Define some parameters that we will use when creating the MarkerMap.

z_size is the dimension of the latent space in the variational auto-encoder. We always use 16
hidden_layer_size is the dimension of the hidden layers in the auto-encoder that come before and after the latent space layer. This is dependent on the data, a good rule of thumb is ~10% of the dimension of the input data. For the CITE-seq data which has 500 columns, we will use 64
k is the number of markers to extract
Set the file_path to wherever your data is

z_size = 16
hidden_layer_size = 64
k=50

file_path = 'data/cite_seq/CITEseq.h5ad'

Data

Set file_path to wherever your data is located. We then read in the data using scanpy and break it into X and y using the parse_data function. The text labels in adata.obs['annotation'] will be converted to number labels so that MarkerMap can use them properly.

We then split the data into training, validation, and test sets with a 70%, 10%, 20% split. MarkerMap uses a validation set during the training process.
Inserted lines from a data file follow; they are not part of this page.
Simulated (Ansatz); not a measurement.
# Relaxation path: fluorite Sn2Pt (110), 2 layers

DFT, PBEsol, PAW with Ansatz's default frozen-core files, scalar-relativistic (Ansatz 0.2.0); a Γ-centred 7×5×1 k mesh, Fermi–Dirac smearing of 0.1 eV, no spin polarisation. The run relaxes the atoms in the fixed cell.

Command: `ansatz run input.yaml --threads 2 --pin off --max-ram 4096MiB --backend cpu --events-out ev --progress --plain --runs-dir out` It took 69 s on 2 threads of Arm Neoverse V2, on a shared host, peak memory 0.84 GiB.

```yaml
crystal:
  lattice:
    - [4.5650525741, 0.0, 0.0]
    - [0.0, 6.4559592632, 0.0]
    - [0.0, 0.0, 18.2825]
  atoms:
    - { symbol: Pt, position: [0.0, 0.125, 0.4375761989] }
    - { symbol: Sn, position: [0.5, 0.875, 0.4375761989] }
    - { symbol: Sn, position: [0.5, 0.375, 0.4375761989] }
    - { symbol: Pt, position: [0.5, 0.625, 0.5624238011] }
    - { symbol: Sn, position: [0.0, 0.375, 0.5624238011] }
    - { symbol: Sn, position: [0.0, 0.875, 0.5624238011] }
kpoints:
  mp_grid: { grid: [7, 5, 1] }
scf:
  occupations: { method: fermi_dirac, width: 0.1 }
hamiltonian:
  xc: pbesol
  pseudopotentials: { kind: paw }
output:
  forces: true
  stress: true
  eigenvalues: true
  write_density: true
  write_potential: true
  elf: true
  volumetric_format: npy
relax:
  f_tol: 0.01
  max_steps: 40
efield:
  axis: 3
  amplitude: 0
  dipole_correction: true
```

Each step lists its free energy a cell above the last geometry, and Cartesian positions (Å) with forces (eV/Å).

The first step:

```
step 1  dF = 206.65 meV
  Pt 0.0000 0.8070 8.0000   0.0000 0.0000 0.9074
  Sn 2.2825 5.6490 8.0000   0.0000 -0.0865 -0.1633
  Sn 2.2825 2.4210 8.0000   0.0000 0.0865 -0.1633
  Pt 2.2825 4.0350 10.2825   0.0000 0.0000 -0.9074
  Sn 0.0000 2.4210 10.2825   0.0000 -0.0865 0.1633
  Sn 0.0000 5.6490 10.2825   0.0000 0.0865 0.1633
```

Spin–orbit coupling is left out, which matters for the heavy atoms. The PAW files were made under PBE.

file_path = '../data/cite_seq/CITEseq.h5ad'

adata = sc.read_h5ad(file_path)
adata.obs['annotation'] = adata.obs['names']
X, y, encoder = parse_adata(adata)

train_dataloader, val_dataloader, _, train_indices, val_indices, test_indices = split_data_into_dataloaders(
    X,
    y,
    train_size=0.7,
    val_size=0.1,
)
X.shape

Define and Train the Model

Now it is time to define the MarkerMap. There are many hyperparameters than can be tuned here, but the most important are k and the loss_tradeoff. The k parameter may require some domain knowledge, but it is fairly easy to benchmark for different levels of k, as we will see in the later examples. Loss_tradeoff is also important, see the paper for a further discussion. In general, we have 3 levels, 0 (supervised only), 0.5 (mixed supervised-unsupervised) and 1 (unsupervised only). This step may take a couple of minutes.

supervised_marker_map = MarkerMap(X.shape[1], hidden_layer_size, z_size, len(np.unique(y)), k, loss_tradeoff=0)
train_model(supervised_marker_map, train_dataloader, val_dataloader)

Evaluate the model

Finally, we test the model. The new_model_metrics function trains a simple model such as a RandomForestClassifer on the training data restricted to the k markers, and then evaluates it on the testing data. We then print the misclassification rate, the f1-score, and plot a confusion matrix.

misclass_rate, test_rep, cm = new_model_metrics(
    X[np.concatenate([train_indices, val_indices]), :],
    y[np.concatenate([train_indices, val_indices])],
    X[test_indices, :],
    y[test_indices],
    markers = supervised_marker_map.markers().clone().cpu().detach().numpy(),
)

print(misclass_rate)
print(test_rep['weighted avg']['f1-score'])
plot_confusion_matrix(cm, encoder.classes_)

Benchmark Example

Now we will do an example where we use the benchmarking tools of the package. Follows the steps from the Simple Example through the data section, then pick up here. Alternatively, checkout out scripts/quick_start_benchmark.py for a python script or notebooks/quick_start_benchmark.ipynb for a Jupyter Notebook.

Define the Models

Now it is time to define all the models that we are benchmarking. For this tutorial, we will benchmark the three versions of MarkerMap: Supervised, Mixed, and Unsupervised. Each model in this repository comes with a function getBenchmarker where we specify all the parameters used for constructing the model and all the parameters used for training the model. The benchmark function will then run and evaluate them all. For this tutorial we will also specify a train argument, max_epochs which limits the number of epochs during training.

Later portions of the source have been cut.